For the most up-to-date and comprehensive course information, including current offerings, meeting times, and classrooms, visit the Registrar’s website. For curriculum information, see the Academic Catalog.

Sections of ENGL 7976 Directed Study and ENGL 7990 Master’s Thesis are created upon successful petition. These are credit-bearing courses. See Banner Class Schedule for non-credit bearing course information (ENGL 6960, 7000, 8960, 9986, 9990, and 9996).

First day of fall graduate class registration: April 5

The following information is subject to change.

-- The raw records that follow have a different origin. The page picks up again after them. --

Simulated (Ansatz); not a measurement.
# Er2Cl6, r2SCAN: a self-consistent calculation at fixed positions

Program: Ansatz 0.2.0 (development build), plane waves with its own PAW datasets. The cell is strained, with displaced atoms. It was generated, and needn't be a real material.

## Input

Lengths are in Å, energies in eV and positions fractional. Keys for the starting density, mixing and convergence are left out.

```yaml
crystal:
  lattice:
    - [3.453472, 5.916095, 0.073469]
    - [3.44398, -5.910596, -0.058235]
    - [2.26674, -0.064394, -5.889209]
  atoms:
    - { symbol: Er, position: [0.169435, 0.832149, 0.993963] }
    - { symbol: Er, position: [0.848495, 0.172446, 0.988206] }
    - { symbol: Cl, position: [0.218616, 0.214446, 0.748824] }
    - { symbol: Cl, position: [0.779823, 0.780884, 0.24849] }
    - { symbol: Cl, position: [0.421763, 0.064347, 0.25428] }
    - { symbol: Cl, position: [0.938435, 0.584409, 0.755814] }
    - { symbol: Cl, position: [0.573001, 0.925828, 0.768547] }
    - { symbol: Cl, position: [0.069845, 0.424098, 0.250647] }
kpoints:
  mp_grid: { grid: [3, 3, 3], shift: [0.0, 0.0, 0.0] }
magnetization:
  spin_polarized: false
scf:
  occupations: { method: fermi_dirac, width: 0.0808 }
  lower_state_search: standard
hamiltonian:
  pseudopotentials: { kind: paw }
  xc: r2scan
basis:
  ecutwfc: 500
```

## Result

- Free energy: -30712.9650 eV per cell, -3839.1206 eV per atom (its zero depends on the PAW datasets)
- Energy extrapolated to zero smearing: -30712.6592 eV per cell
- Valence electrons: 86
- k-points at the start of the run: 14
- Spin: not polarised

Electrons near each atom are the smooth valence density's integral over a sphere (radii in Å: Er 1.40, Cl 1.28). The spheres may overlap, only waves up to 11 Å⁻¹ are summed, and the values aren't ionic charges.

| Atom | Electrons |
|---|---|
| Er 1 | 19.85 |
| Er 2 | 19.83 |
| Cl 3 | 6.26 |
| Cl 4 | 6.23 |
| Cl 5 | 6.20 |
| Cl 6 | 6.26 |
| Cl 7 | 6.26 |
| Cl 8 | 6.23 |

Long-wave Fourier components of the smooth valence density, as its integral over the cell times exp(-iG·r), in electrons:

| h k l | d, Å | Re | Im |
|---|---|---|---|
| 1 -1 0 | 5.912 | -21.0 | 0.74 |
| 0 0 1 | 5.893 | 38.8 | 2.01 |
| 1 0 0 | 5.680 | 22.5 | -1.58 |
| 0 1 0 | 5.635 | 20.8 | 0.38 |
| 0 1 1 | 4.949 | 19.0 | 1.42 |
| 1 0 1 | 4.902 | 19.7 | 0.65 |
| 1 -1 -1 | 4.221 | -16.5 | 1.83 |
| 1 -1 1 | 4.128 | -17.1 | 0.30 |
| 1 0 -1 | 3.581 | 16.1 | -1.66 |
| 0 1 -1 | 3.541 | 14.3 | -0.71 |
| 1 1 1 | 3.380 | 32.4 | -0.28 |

Courses by Curriculum Area

Proseminar (Fall only)

ENGL 5103 Proseminar

Instructor: Professor Theo Davis
Sequence: Thursday, 3-6 p.m.

Proseminar introduces the history and current scholarly practices of English studies. Surveys theoretical, methodological, and institutional issues in the development of the discipline; introduces students to the research of the English department’s graduate faculty; and offers opportunities for the practice of key components of scholarly production, including formulating research questions, using databases, conducting literature reviews, and writing and presenting scholarship in common formats other than the long research paper, such as conference proposals, oral presentations, and book reviews. Prereq. English degree students only.

Theories and Methods (0)

See Spring 2020.

Literary Periods (2)

Literature Pre-1700

ENGL 7282 Topics in Renaissance Literature: Material Shakespeare, Agential Shakespeare, Sustainable Shakespeare

Instructor: Professor Erika Boeckeler
Sequence: Wednesday, 3-6 p.m.

Topic updated March 26, 2019. Description forthcoming.

Literature 1700-1900

ENGL 7351 Topics in Literary Studies: Realism in Victorian Literature

Instructor: Professor Lori Lefkovitz
*UPDATED March 19, 2019* Sequence: Tuesday Thursdays, 6-9 p.m.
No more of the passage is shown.